Apparently Electron was using a private API to tweak how window border shadows were rendered.[0] I leave it to you to decide how to assign blame.

[0] https://github.com/electron/electron/pull/48376

discuss

order

friendzis|4 months ago

What's private API?

If it is accessible from userspace it is by no means private.

Does it mean the API is private in the sense of "unstable" interface? It could very well break the userspace app relying on undocumented behavior, however, crucially here, anything that is exposed to userland WILL at some point be used by some application, be it legitimate or malicious, and it should not break the OS in any way. That's basic hygiene, not even security.

inb4: yes, userspace app could trigger e.g. millions of io operations and millions of number crunching threads and thus cripple the rest of userspace (or at least the rest of userspace at given priority level), yet the system part should still run within performance envelope. Insert "Task Manager (Not Responding)" meme.

fingerlocks|4 months ago

It’s not in a public header. You can easily snoop “private” properties and methods quite easily in Objective-C, because the concept doesn’t exist. It doesn’t exist in C either, but if you roll up your sleeves and figure out the memory layout and offsets, you can do whatever.

krferriter|4 months ago

Breaking stuff just to add more complicated border shadows. Crazy priorities.

biohazard2|4 months ago

Can we blame the Apple employees who apparently never tested their new OS release with any Electron-based application?

rollcat|4 months ago

How else do you get the message across? Do not use the private APIs.

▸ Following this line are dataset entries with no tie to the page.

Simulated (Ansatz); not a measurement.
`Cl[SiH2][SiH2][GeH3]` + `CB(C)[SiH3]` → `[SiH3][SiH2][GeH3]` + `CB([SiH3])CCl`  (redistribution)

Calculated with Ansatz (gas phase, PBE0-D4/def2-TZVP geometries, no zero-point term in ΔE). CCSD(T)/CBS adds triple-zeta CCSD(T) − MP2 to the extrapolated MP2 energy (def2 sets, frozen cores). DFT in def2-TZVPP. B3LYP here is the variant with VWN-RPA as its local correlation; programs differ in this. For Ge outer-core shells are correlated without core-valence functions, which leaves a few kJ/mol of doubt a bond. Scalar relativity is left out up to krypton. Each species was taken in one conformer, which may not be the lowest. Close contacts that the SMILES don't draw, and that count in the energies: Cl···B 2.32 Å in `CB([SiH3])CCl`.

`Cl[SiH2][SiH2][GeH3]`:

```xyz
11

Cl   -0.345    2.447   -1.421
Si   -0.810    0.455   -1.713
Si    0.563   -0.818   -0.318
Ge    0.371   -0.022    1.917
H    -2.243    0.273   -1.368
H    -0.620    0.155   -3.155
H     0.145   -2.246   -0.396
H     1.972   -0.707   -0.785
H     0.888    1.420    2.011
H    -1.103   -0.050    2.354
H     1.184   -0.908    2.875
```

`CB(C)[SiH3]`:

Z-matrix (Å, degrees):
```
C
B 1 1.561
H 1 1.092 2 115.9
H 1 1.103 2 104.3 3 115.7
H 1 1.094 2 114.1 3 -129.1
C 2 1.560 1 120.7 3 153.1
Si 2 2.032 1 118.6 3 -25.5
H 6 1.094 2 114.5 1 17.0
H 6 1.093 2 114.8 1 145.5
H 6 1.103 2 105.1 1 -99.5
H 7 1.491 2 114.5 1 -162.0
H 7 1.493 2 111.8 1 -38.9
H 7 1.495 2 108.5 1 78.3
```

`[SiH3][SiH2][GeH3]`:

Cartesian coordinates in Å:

Electron is most likely using a whole ton more. Apple is sending a message. "Fix your crap or expect more."

fragmede|4 months ago

the reason for having a large public beta process would be to get broader testing that definitely should have found this

zer0zzz|4 months ago

I’m glad they broke it. People that use private APIs in their apps must suffer.

sersi|4 months ago

If any apple app uses a private api then that api should be made public and documented. Having private apis is unfair competition and bad practice

friendzis|4 months ago

There's no meaningful difference between "private" and "documented, but changing every patch release" from userspace POV, yet not committing to documentation saves development effort for the same result, hence "private" APIs. If anything, private apis let "system" apps run at userspace, reducing attack surface dramatically.